3. Chronic lateness. When it comes to getting to work on time, you may think "better late than never," but your employer probably feels differently. According to experts, tardiness costs U.S. businesses more than $3 billion each year in lost productivity. And the effect on the bottom line is significant: An employee who's 10 minutes late every day has, by the end of the year, taken the equivalent of an entire week's paid vacation.

4. Fowarding Spam. Whether it's a chain letter that promises to bring good luck or a YouTube video of silly pet tricks, it's not appropriate office communication. Nowadays, there's email overload in virtually any workplace, and forwarding SPAM to your colleagues will probably just annoy them. Plus, your boss may be watching: According to the 2001 Electronic Policies and Practices Survey, nearly 62 percent of employers exercise their legal right to monitor employees' email.

5. Warbdrobe Malfunctions. These days, lots of office dress codes are business casual—but that doesn't mean anything goes. In a recent U.K. study, employers were asked which habit they found most annoying among employees, and more than 25 percent responded that it was unsuitable clothing or appearance. Moreover, according to a survey by California-based staffing service Accountemps, nearly 40 percent of managers said they thought workers appeared too casual when dressing down.

6. Being a Cellphone Addict. Mobile phones are invaluable devices for touching base, making plans, and averting catastrophes. But at work, you should be focused on the job at hand--not chatting with Mom from your cubicle. The problem is, some cell users are so addicted that they duck out of meetings to answer their phones or send text messages. Instead, turn off the ringer from nine to five, and if you must talk on the phone, do it from a private area.
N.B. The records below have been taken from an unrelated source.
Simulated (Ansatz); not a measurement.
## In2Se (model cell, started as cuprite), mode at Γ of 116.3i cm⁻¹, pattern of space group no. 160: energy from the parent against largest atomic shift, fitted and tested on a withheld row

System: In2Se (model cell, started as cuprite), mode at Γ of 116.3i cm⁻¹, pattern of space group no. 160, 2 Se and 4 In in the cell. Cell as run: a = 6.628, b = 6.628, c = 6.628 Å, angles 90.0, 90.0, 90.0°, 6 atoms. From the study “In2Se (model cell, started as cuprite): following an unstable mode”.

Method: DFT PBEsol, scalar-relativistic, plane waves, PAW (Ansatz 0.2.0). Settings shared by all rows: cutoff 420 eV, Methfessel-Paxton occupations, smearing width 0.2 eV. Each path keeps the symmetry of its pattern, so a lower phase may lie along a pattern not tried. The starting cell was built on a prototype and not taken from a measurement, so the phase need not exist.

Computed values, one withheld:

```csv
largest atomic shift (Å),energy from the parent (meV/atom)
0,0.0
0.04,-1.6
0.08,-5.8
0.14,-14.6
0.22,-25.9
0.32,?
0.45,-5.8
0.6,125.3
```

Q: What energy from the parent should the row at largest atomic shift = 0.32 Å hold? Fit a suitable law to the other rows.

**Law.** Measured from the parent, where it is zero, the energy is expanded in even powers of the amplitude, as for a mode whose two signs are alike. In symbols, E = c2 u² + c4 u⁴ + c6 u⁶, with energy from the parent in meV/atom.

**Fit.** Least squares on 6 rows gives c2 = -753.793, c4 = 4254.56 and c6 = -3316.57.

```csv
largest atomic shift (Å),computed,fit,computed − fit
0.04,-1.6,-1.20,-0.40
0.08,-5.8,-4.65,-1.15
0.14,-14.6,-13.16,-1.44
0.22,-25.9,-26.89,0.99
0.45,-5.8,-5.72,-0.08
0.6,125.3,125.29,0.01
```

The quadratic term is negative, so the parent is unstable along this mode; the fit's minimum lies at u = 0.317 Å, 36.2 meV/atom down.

7. Bullying. As it turns out, bullying isn't just found in schoolyards. A growing body of research suggests that intimidation and abuse run rampant in the workplace. According to the Workplace Bullying Institute (WBI), on-the-job bullying can be defined as "repeated, health-harming mistreatment" that may include verbal abuse, offensive conduct, or sabotage. Although historically, workplace harassment guidelines are limited to guarding against sexual and racial discrimination, since 2003, 13 states have introduced some version of the Healthy Workplace Bill to address status-independent harassment.